By: Paul von Martels, Vice President Prime and Reverse Mortgage Lending, Equitable Bank
More often, Canadians are choosing to age in place. In fact, 86% of surveyed Canadian boomers resist the idea of moving to a care facility or even to downsizing, preferring to stay in their homes for as long as possible 1. Given this desire and the importance home equity plays in retirement planning, financial advisors are engaging in discussions with their clients earlier about optimal ways to finance this lifestyle decision.
Equitable Bank is supporting clients in this regard through its Reverse Mortgage solution. By accessing a portion of home equity, all at once or through regular advances, Canadians are bridging cash flow needs and enabling tax, government program participation and investment portfolio optimization. Home Equity Lines of Credit (HELOCs) have traditionally been the solution of choice, however for many seniors, the income qualification requirements prove difficult and certain conditions could be problematic. For example, HELOCs can be called by the lender at any time, interest payments must be made monthly, and finally, borrowers are responsible for situations where the HELOC balance exceeds the value of the mortgaged property. Reverse mortgages are designed intentionally to address these limitations. The key HELOC advantage is its cost; with rates at Prime + 50 bps3 and the ability to repay at no cost, HELOCs can be quite cost efficient. To make reverse mortgages more accessible, Equitable Bank has challenged the norm, offering very competitive rates; for example, a 1 year fixed Lump Sum Reverse Mortgage carries an annual rate of 3.94%2 vs. 2.95% on a HELOC3.
The reverse mortgage narrative is changing. The product is better, the rates lower, and more than ever, it serves a critical financial planning need – aging in place. Equitable Bank’s Decumulation lending products are unique, helping clients access equity in unique and low-cost ways.

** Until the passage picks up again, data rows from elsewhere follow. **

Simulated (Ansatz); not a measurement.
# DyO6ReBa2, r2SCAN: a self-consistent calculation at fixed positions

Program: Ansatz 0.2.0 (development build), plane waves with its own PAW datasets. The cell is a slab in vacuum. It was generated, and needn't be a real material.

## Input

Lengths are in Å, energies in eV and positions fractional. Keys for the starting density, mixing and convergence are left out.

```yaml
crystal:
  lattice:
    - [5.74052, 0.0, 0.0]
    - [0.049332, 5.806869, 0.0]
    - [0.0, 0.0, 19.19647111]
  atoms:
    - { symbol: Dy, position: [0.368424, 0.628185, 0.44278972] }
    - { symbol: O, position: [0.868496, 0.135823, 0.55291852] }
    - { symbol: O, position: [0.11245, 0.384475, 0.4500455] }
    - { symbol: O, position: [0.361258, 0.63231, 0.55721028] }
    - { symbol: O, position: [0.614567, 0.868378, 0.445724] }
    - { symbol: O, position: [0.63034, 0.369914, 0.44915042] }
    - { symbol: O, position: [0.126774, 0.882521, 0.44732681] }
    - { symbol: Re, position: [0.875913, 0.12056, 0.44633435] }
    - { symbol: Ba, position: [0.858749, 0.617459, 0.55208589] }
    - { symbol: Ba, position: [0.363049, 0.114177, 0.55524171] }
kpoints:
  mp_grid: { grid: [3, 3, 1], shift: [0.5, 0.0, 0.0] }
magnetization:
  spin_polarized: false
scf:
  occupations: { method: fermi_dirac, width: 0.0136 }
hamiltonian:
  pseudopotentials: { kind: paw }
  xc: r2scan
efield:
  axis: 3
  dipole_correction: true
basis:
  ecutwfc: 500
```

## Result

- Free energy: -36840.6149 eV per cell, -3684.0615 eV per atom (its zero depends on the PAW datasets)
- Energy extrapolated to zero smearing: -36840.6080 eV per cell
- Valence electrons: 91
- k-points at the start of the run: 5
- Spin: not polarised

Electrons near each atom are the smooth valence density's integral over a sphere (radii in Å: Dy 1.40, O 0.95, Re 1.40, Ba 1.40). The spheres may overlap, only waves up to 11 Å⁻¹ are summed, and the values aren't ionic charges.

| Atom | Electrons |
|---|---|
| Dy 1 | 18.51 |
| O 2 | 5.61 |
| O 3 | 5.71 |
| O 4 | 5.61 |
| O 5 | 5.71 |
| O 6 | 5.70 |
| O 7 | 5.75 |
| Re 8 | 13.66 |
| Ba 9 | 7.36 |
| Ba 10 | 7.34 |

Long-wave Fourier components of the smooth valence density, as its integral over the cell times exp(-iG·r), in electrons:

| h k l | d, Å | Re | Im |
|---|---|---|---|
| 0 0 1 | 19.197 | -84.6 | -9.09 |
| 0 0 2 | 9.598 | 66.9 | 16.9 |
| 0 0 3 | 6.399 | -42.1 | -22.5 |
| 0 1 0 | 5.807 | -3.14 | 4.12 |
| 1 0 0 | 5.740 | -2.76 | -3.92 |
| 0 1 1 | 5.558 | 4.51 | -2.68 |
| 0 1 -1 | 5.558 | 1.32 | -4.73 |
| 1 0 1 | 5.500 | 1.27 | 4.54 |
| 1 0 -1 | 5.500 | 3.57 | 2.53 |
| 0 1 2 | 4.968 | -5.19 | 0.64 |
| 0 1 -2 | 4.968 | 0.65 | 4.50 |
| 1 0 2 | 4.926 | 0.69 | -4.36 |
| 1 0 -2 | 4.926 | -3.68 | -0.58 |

Below are three common borrower uses:
- Income Supplement
- Debt Refinancing
- Purchasing a New Property
Clients facing cash flow shortfalls can elect to schedule regular advances from their reverse mortgage, similar to an annuity. This helps with budgeting, better manages interest accumulation, and is often coordinated with a delayed draw-down of an investment portfolio. It’s common that clients take a one-time draw upfront to help pay off higher cost debt or to make some basic home improvements and with the remaining credit limit, schedule regular payments over 5 to 10 years. Should something unexpected occur in your client’s life requiring them to cancel future payments and take all remaining funds as an ad-hoc draw, that’s fine too.
Reverse mortgages are often used as an effective refinancing solution – to payout mortgages requiring regular payments, and/or higher interest-bearing loans like credit cards and private mortgages. For those with no clear repayment path or those simply struggling to make their payments, reverse mortgages can provide (critical) breathing room.
Although less common, borrowers can use funds to purchase a new property, most often to finance the purchase of a smaller home that’s more suitable to aging-in-place. The mortgage can be timed with the purchase, reducing the initial capital outlay.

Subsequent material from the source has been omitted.